The effect of stripe domain structure on dynamic permeability of thin ferromagnetic films with out-of-plane uniaxial anisotropy

TL;DR

This paper derives analytical expressions for the frequency-dependent permeability of thin ferromagnetic films with stripe domains and out-of-plane anisotropy, aiding the development of high-permeability microwave magnetic materials.

Contribution

It introduces a theoretical model for permeability in stripe domain ferromagnetic films considering anisotropy and domain structure effects.

Findings

Derived analytical expressions for permeability tensor components.

Identified conditions for maximal microwave permeability.
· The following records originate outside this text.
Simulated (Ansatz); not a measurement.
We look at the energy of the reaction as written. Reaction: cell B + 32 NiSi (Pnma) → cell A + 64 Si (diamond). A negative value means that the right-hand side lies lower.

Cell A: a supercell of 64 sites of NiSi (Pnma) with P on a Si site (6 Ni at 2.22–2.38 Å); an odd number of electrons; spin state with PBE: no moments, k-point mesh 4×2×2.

Analyzed the influence of domain width and anisotropy angle.

Abstract

The permeability is calculated for a thin ferromagnetic film with the stripe domain structure and out-of-plane uniaxial magnetic anisotropy. Analytical expressions for the frequency dependence of components of permeability tensor are derived with the use of the Smit-Beljers method, with the thickness of domain walls and the domain wall motion being neglected. The effect of the domain width and the angle between the anisotropy axis and the film plane on the frequency dependence of the permeability is analyzed. General equations relating the static permeability components and the ferromagnetic resonance frequencies are found. The results of the approach are applied to the derivation of the constraint for the microwave permeability of thin ferromagnetic films. The analysis of the constraint as a function of the axis deviation angle, the domain aspect ratio and the damping parameter allows the conditions to be found for maximal microwave permeability. The results obtained may be useful in connection with the problem of developing high-permeable microwave magnetic materials.